Computer Science Graduate Seeks To Close Gender Gap

By Jessica Skropanic
Redding Record Searchlight, Calif.

WWR Article Summary (tl;dr) Breanna Devore-McDonald is on a mission. The recent Notre Dame grad who will enter a computer science doctoral program in the fall, wants to change perceptions about women in computer science.

Redding Record Searchlight, Calif.

At 21, Breanna Devore-McDonald has the next few years planned out.

The Anderson resident just graduated from Notre Dame with a bachelor’s degree in computer science, where she attended on a full scholarship. She’ll enter a doctoral program in the fall.

This summer, she’ll work as an instructor at Girls Who Code, a Bay Area coding camp for high school girls who want to enter computer science and related fields.

The camp’s purpose is to help underrepresented minorities close the gender gap in STEM fields like computer science.

When she’s teaching, Devore-McDonald will be able to relate from personal experience what it’s like to be the only woman in the room.

“I’ve had a lot of mixed experiences,” Devore-McDonald said. “It’s hard to tell that you’re the only woman at Notre Dame. People (there) aren’t as discriminating as other places. I didn’t realize how big of a difference it is between a man and a woman in my field.”

She found out just how big those differences were when she did summer internships while at university.
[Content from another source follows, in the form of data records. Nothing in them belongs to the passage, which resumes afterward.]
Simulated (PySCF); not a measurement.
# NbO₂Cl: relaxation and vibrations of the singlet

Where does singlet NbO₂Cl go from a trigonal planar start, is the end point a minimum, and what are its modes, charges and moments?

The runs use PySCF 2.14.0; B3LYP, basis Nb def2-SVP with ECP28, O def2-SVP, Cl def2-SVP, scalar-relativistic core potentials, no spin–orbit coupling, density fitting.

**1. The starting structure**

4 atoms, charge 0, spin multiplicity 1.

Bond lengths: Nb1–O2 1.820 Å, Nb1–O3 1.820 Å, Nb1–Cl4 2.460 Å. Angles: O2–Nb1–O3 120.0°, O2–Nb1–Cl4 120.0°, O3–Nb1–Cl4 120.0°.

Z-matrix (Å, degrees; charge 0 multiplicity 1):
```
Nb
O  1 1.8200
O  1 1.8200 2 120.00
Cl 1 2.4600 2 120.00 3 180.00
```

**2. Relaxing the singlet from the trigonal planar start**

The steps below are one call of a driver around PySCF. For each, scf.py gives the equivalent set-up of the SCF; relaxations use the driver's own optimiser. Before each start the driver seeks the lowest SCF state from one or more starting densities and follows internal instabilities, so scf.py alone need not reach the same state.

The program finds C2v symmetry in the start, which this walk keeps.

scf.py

“I had two internships, both with IBM. My first internship in Dublin, Ireland, went swimmingly. People expected me to do as much and to know as much as my male peers.”

The second one, in San Jose, wasn’t as pleasant.

“It went terribly. I was one of maybe three female interns in 30. Not all of my male peers were bad at all, but there was a group of about five that really didn’t think women were meant to be in computer science — that they weren’t capable enough.”